Prevent Moss Buildup
As the wet weather returns, moss starts growing again in shaded and other areas which stay constantly moist on top of the soil. Applying “Moss Out” or other moss killing products now, will reduce or prevent this buildup. All the products which are for use around plants contain an iron compound such as iron sulfate. They not only kill moss, but also provide iron, an important nutrient which stimulates chlorophyll production in plants and produces a dark green color. If you have not applied fertilizer this fall, you can apply a combination fertilizer/moss control product. Moss control products for concrete, wood and other surfaces contain zinc instead of iron. Iron stains concrete a rust color, so do not apply plant moss control products to concrete. Let us know if you would like us to apply one of these products for you.
Bulb Digging and Storage
Many summer flowering bulbs will freeze if left in the ground over winter. Gladiolus, Canna, Ranunculus and Anemone normally survive. Dahlias sometimes survive, but it is safer to dig them. Tuberous Begonias seldom survive unless planted near a building or other protected area.

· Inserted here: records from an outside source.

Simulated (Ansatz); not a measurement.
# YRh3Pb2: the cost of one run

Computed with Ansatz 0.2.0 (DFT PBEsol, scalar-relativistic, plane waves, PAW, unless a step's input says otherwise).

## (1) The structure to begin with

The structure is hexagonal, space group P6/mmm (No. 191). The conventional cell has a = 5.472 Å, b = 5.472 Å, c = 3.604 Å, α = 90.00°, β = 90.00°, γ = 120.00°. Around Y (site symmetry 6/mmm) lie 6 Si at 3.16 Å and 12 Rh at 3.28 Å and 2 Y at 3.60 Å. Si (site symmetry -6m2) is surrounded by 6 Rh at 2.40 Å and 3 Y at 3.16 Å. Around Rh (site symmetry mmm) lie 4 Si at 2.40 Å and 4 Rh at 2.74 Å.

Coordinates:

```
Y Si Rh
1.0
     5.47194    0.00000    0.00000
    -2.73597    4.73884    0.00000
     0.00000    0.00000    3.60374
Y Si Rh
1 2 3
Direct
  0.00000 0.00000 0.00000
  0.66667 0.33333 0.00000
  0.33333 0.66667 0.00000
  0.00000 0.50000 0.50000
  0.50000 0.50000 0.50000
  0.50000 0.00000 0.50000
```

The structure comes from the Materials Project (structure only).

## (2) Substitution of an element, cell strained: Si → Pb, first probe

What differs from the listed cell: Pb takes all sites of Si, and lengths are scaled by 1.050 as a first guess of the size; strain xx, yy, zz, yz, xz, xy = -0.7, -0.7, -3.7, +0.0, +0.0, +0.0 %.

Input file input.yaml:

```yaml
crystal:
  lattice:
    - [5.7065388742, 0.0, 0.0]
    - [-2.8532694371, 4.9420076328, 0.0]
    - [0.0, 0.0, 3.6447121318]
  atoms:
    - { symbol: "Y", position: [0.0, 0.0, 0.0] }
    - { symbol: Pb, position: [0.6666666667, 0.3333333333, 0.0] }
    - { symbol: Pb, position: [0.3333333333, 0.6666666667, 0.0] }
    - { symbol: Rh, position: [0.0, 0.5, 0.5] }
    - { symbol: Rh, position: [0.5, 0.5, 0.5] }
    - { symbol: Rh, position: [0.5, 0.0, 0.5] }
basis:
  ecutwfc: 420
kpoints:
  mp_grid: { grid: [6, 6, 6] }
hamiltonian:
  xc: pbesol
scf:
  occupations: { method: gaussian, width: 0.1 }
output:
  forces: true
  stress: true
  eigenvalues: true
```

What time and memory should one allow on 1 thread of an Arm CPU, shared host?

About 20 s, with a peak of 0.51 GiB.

The best time to dig is after frost has damaged the tops but it has not gotten cold enough to freeze bulbs in the ground. That is usually about mid November. After digging, cut off the tops leaving an inch or two of stem. Bulbs can be washed with water or simply brushed to remove dirt. They should be air dried a few days in a location where they will not freeze. After drying, stems usually separate easily from the bulbs. Dahlias with multiple tubers can be divided. Make sure each tuber has an attached growing point.
I like to use dry vermiculite or sawdust to store bulbs. This prevents them from drying too much. Best storage temperature is between 35 and 50 degrees F. They can be stored in a refrigerator if there is nothing else which generates humidity.
This is also a good time to divide and replant hardy bulbs such as iris and lilies. Iris should be dug and replanted about every 3 to 4 years. The older, inner rhizomes should be discarded and the outer, newer ones replanted. Tops can be cut back to 4 to 6 inches in length.
Lily bulbs also become too crowded after 3 to 4 years in the same location. Bulbs can be dug up and spaced so they are about 6 inches apart.
Now is also the time to plant hardy, spring flowering bulbs such as daffodils and tulips. Bulbs give the best landscape effect when planted in clusters of at least 6 bulbs. Spring flowering bulbs can be planted in annual flower beds. Then new annual flowers can be planted between the bulbs next spring.
For most plants, fall is an excellent time to prune. By now plants have become dormant and pruning will not stimulate new growth. However, spring-flowering shrubs have their flower buds already set. Pruning now will remove many of those buds and reduce next spring’s bloom.
Avoid using power clippers or shears to prune unless you want a formal shape such as a hedge or upright cone. Shearing causes plants to grow very thick with multiple branching on the outer edges. Inner tissue is shaded and stops producing leaves.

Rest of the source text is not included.